Mickey and Mo smelling the roses in Oslo 

Mickey and Mo (AKA Michael McCready and Maurice Curtis) were teammates before they were teammates. Both hail from Derry in Northern Ireland, and both played on the same outdoor team as well as in the Derry street soccer program before being selected for the 2025 Northern Ireland Homeless World Cup team. 

Mickey had actually been selected for the Northern Ireland Homeless World Cup team when the tournament was first held in Oslo in 2017, but he’d had to politely decline the offer as his first child was due at that time. Almost a decade later he’s getting to realise the opportunity—in the same location as the original. 

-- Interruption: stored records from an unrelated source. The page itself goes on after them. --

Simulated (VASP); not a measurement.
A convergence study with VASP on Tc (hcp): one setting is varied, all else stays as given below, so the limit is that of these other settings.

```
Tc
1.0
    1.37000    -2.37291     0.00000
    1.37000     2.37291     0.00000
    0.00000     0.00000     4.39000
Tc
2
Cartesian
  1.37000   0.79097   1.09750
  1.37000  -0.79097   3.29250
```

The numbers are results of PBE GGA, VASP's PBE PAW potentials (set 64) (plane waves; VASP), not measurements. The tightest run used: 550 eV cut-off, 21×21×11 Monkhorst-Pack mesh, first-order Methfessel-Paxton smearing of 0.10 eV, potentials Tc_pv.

It’s Mo’s first time round, although like Mickey he’s been part of the Northern Ireland street soccer programme for the better part of a decade. Both men came in as a way of navigating away from drug and/or alcohol challenges. 

“Before I got into street soccer, I had a drug and drink problem, and was going through the world just being in debt, falling out with people,” Curtis explains. He heard about the street soccer programme through social media and thought it would be worth trying.

“Ever since, I haven’t looked back. I’ve just been going forward,” he explains. Now straight edge and Christian, he says, “I’m not falling out with nobody. I’m at peace, and I’m alive.” As he terms it: “I met a better friend group. I met a family.”

‘One big family’ is a term you hear around the Northern Ireland team, and it’s by design. The programme is intended to be inclusive and supportive, and teammates come up to congratulate and banter with Mo and Mickey about their just-finished game during our interview.

For Mickey, it’s a welcome shift. He had some challenges with alcohol after a break-up and found football to be the thing that helped him regain his footing. Now 40, he’s physically fit and can play all day, but comments on how he’s noticed how much street soccer also benefits his and others’ mental health.

His children, the one born just before the 2017 tournament, are now old enough to follow his tournament experience at home. “They actually streamed it live on their Facebook. They YouTube me playing every game. So it’s good. They phoned me and my boy was crying back home, and I ended up crying,” he says. His children are incredibly proud of him, he agrees. He adds, “I’m also proud of myself for getting here.”

Mo has a series of tattoos, many of which feature roses. They don’t mean anything specific, he tells me. “I just like roses.” Does he grow them? “No,” he says. “I just like to smell them.” He says it and wears the sleeve so simply, so confidently, that it’s a surprise to hear that he didn’t previously consider himself overly self-assured or outgoing.

“Before [the tournament] I wouldn’t really be up for mixing with different kinds of people, yeah? But now, since I’ve been here, it’s given me more confidence to chat with someone. Say hello, yeah, just have a chat,” he says. 

That’s something he and Mickey are now doing plenty of, including showing their opponents great respect. They were stronger than the Australian and Japanese teams they encountered in the tournament’s opening rounds, but credited the teams and championed them on their performance, and congratulated them when they scored goals. “Fair play to them, because there’s not many teams here have boys and girls in one team,” Mickey says of Australia particularly.

Northern Ireland will likely be strong contenders throughout the tournament; a player from another team aptly described them as some of the tournament’s best finishers. But it’s also clear any results will be retained in perspective. For Mo, it’s a first chance. For Mickey, it’s a second. For both it’s a one-time participation given Homeless World Cup rules are that players can only participate in the tournament once. Both are clearly taking full advantage of it.